Influential feminist and gender studies academic Judith Butler has prompted outrage after she described the rapes and murders that took place on October 7 as acts of “armed resistance” against state violence.

The longtime Israel critic made the remark during a discussion on the conflict hosted by the French YouTube show Paroles d’Honneur.

Butler said that the attacks were “anguishing” and “terrible”, but added: “We can have a debate about whether we think it’s right.

“It was an act of armed resistance. It is not a terrorist attack and it’s not an antisemitic attack; it was an attack against Israelis.

“You know I did not like that attack, I have gone public with this [and] I have got in trouble for saying it was for anguishing, it was terrible.”

Dave Rich, Head of Policy at the Community Security Trust, wrote in response: “This is the thinking by which Hamas, an intolerant, reactionary organisation whose beliefs and actions ought to repel every left wing value and principle, gets redefined as progressive.”

Spokesman for Israel Eylon Levy, wrote: “Narrator: If you believe burning whole families alive and raping girls is an act of armed resistance, you are not a voice for peace. Whether you’re a Jew either is arguable.”

Butler also told the discussion: “I would be very foolish if I ... decided that the only violence in the scene was the violence done to Israeli people.

“This was an uprising that came from a state of subjugation and against a violent state apparatus. Now you can be for or against armed resistance, you can be for or against Hamas, but let us at least call it armed resistance and then we can have a debate.”

The academic continued, “The problem is if you call it armed resistance, you are immediately thought to be in favour of armed resistance, and it’s like, well actually, not that armed resistance.

“We can discuss armed resistance – it is an open debate,” they said.

Butler’s remarks have been widely shared, including by Hamas media outlet Quds News Network.
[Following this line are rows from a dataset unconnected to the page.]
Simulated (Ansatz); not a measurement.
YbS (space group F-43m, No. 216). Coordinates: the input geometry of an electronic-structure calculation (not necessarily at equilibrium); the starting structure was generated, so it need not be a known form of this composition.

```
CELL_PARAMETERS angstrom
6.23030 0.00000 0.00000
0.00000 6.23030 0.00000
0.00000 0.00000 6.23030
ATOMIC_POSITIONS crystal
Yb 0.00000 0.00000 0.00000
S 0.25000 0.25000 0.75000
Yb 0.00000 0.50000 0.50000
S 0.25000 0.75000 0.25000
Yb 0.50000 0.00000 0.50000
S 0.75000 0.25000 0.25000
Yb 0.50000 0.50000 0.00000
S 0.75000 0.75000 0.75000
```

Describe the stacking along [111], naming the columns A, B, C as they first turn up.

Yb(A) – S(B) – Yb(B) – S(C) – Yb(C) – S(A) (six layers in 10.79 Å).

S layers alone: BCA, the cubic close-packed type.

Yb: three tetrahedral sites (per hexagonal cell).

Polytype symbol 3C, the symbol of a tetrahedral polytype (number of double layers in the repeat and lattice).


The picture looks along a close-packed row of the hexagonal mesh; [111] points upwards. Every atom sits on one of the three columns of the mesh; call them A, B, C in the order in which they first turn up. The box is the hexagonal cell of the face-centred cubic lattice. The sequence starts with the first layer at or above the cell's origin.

A professor in Comparative Literature at the University of Berkley, Butler’s ideas have made their way into most UK undergraduate arts and humanities courses.

Famed for their book Gender Trouble, the 68-year-old has written extensively about identity and coined the phrase “gender performativity”.

Butler is Jewish, and many of her opinion pieces and interviews about Israel and Palestine include the words “as a Jew”.

In October the academic used an essay in the London Review of Books to condemn the Hamas attacks: “The only possible response to such killings is unequivocal condemnation”.

In the same piece, Butler argued that Palestinians were “subject to apartheid rules, colonial rule and statelessness”. Butler is a frequent proponent of the Boycott, Divestment and Sanctions movement (BDS) and in October called Israel’s war against Hamas in Gaza a “genocide”.

The New Yorker described Butler as an “international celebrity academic”, while an entry for Butler in the Routledge Handbook of Marxism and Post-Marxism says they "bear some comparison with Marx".

Their feminist and queer theories are part of a wave of academia that builds on the work of Frantz Fanon and seeks to challenge notions of identity.

Butler is an influential voice in that debate. Amazon Books showed 276 results for the academic, while Google showed over 25 million. Her work is recommended for sixth-form students to read before they make an Oxbridge application.